I'm going to use a simpler example that gives you the same error, consider a base with just one alias defined and a subclass that tries to use it:

template <typename T>
class Base {
 public:
  using value_type = T;
};

template <typename T>
class Derived : public Base<T> {
  value_type func();  // error
};

Because of the crazy nature of templates, the compiler can't know what value_type is at this point. You have to tell it that it comes from the Base class either by qualifying it:

template <typename T>
class Derived : public Base<T> {
  typename Base<T>::value_type func();
};

or telling the compiler with a using declaration that you are intending to use a base class type alias

template <typename T>
class Derived : public Base<T> {
  using typename Base<T>::value_type;
  value_type func();
};

The compiler can't actually know that Base<T> contains a value_type until it knows what T is and instantiates the template. Why can't it just look at the Base template? -- such a thing would be theoretically possible, but it doesn't know what specializations will be available. If somewhere else you had

template<>
class Base<int> {};

Then Derived<int> would have to look for value_type elsewhere in its scope, and that's what it does in your original code. It tries to find a value_type and fails. This behavior can lead to some surprising results:

using value_type = char;
template <typename T>
class Derived : public Base<T> {
  value_type func(); // this is the global value_type = char, always
};

For a more ground-up explanation on related topics you can read my medium post

Answer 2

The issue here is that the base class LooperQueue is a dependent base class, which depends on the template parameter Tp and Sequence , then its complete type can't be determined without knowing the template arguments. Standard C++ says that nondependent names (like size_type , reference and value_type ) won't be looked up in dependent base classes.

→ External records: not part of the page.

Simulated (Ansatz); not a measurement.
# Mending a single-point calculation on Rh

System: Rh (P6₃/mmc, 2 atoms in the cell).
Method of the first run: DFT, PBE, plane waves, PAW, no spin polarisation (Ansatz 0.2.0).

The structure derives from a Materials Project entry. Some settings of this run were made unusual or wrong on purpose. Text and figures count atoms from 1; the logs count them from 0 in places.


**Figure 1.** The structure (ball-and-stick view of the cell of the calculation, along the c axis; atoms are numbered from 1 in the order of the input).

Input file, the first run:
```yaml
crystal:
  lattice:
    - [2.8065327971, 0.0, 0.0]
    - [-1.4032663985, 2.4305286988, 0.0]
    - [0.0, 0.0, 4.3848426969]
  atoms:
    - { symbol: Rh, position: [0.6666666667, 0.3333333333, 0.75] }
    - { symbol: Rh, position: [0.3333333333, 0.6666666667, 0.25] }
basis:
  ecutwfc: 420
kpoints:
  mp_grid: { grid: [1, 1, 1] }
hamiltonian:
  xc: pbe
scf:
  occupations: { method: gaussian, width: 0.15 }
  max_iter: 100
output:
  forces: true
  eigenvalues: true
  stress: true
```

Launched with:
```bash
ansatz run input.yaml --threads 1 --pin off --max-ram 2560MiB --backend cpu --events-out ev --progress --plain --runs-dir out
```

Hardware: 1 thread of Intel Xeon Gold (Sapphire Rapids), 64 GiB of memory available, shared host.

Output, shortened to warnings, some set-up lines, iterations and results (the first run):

To correct the code, it suffices to make the names qualified by the base class name; then these names can be looked up only at the time of instantiation, and at that time the exact base specialization that must be explored will be known. eg

template<typename _Tp, typename _Sequence = std::deque<_Tp> >
class StdQueue : public LooperQueue<_Tp, _Sequence> {
public:
    typename LooperQueue<_Tp, _Sequence>::::size_type size() override;
    typename LooperQueue<_Tp, _Sequence>::reference front() override;
    void pop() override;
    void push(const typename LooperQueue<_Tp, _Sequence>::value_type &__x) override;
private:
    std::queue<_Tp, _Sequence> mQueue;
};

Answer 3

Most, if not all, of your compilation errors are due to the types in your base class not being examined during name lookup of your derived class. The C++ standard says that you should fully qualify the type names (see this question ). In other words, the types in your template base class are not visible from your derived class without their being fully qualified. Below is a simple example that compiles and runs with g++-6.3.0 -std=c++14 :

#include <iostream>
#include <deque>

using namespace std;

template <typename T, typename S = deque<T> >
class Base
{
public:
    typedef typename S::size_type size_type;

    virtual size_type size() = 0;
};


template <typename T, typename S = deque<T> >
class MyClass : public Base<T, S>
{
public:
    // type name has to be fully qualified
    typedef typename Base<T,S>::size_type size_type;

    // you could use "typename Base<T,S>::size_type" here instead
    size_type size() override { return 0; }
};


int main()
{
    MyClass<int> c;
    cout << c.size() << endl;
}